APNU/AFC owe Guyana an apology – totally unprepared for budget debate

APNU+AFC owe an apology to the Guyanese people, particularly to their supporters. They did nothing to develop this country between 2015 and 2020; they caused more than 37,000 people, including 7,000 sugar workers, to lose their jobs; the majority of the community recreational grounds were un-kept; the country’s financial resources were squandered; the housing, health and education sectors were neglected; and corruption abounded.
Now in Opposition, they continue to neglect their duties to the people of this country; the scrutiny of the national budget is a major responsibility of the Opposition. APNU+AFC failed in Government, now they are rapidly earning the title as the worst Opposition in Guyana’s history, and in Caricom. They must apologise to the Guyanese people, especially their supporters.
BUDGET 2021 debate is in full swing. Among the most remarkable moments during the first day was an APNU/AFC MP calling sugar workers “bloodsuckers”. The sugar workers are hard-working Guyanese workers. For many decades under the PNC, from the 1960s through to the 1990s, sugar workers kept the country from bankruptcy. Public servants and other employees in state corporations were able to receive wages and salaries in part from the sugar levy and the profits from sugar. In the 1980s alone, more than $100B in today’s money value was extracted from the sugar workers as loans – that were never paid back – to keep the country afloat.
In smaller ways, the rice farmers, through the rice levy, contributed. No doubt, sugar is having a difficult time right now; But, make no mistake, SUGAR is not having a handout from the present Government, nor did SUGAR receive a handout from APNU+AFC. The initial subsidies coming from Government after 2011 were from the monies Guyana earned from the EU as a result of the EU providing compensation after their arbitrary withdrawal from our SUGAR Agreement.
After 2015, not only was the subsidy partly from the EU money, it was also from a $30B loan APNU+AFC took in the name of those sugar workers, an amount of money that APNU+AFC still cannot account for. Without a doubt, sugar workers are not “bloodsuckers”, but the sugar workers can point their fingers in a specific direction to the real “bloodsuckers”. Can we guess in which direction those fingers are likely to point?

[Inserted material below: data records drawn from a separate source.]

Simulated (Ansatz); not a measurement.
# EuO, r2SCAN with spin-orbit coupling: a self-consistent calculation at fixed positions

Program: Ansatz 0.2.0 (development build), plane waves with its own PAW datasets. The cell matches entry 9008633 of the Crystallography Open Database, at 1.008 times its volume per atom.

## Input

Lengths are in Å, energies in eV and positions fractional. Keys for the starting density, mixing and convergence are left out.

The sugar workers still want to know where the $30B went? APNU+AFC has a legal, moral and political responsibility and obligation to stand in Parliament and give an account. It is reckless to call the sugar workers “bloodsuckers” when it was your Government that closed four sugar estates, that froze the wages of sugar workers for five years, that took away jobs from 7,000 people.
It is sheer audacity and shamelessness that you would want to show up in a budget debate and the only thing you have to contribute is to say that sugar workers are “bloodsuckers”. Moses Nagamootoo is in hiding since August 2, 2020. He once deemed himself the “champion of sugar workers”. This is his opportunity to gain some redemption. Moses must come out from hiding and condemn his sisters and brothers in the PNC for their continued assault on sugar workers.
But his comrade Khemraj Ramjattan is in Parliament still. He, too, claimed before 2015 that he was a “champion for sugar workers”, but he, too, betrayed the sugar workers. Is he going to try gaining some redemption by standing up in Parliament and denouncing his fellow MPs for shamelessly denigrating sugar workers?
I cannot be in Parliament to speak on behalf of the heroes and heroines in the sugar industry, but I fully expect that the Minister of Agriculture would stand on the side of the sugar workers when he speaks during this debate.
The parliamentary Opposition had eleven days, since BUDGET 2021 was read by Minister Ashni Singh two Fridays ago, to prepare for the debate. In those eleven days, there was barely any official comment from the Leader of the PNC or APNU/AFC (David Granger seems to be hibernating somewhere), from the Leader of the Opposition in Parliament, and from any senior member of the coalition.
On Facebook, a couple of persons among their ranks made some desperately puerile criticisms based on deliberate misrepresentation. Actually, it was not just misrepresentation, it was total fabrication and lies. The main criticism they had to offer was that BUDGET 2021 made no provision for salary increases for public servants. Winston Jordan, the former Minister of Finance, led that lie. The Leader of the Opposition could only say that BUDGET 2021 is like a jet that never took off. What that means is only left to our imagination.
But once the debate started on Monday, people, including their most ardent supporters, realised that the Opposition had no substance to debate BUDGET 2021. Their opening speaker was the worst-ever opening speaker on a BUDGET debate. The PPP never agreed on much with opening debate speakers like Winston Murray, Robert Corbin and Dunstan Barrow, but they respected them for their cogent presentations. BUDGET 2021 debate had an opening that now stands as the worst in the parliamentary history of Guyana. It never got better, as Opposition speakers, one after the other, outperformed their colleagues as being more and more belligerent, empty and shameless.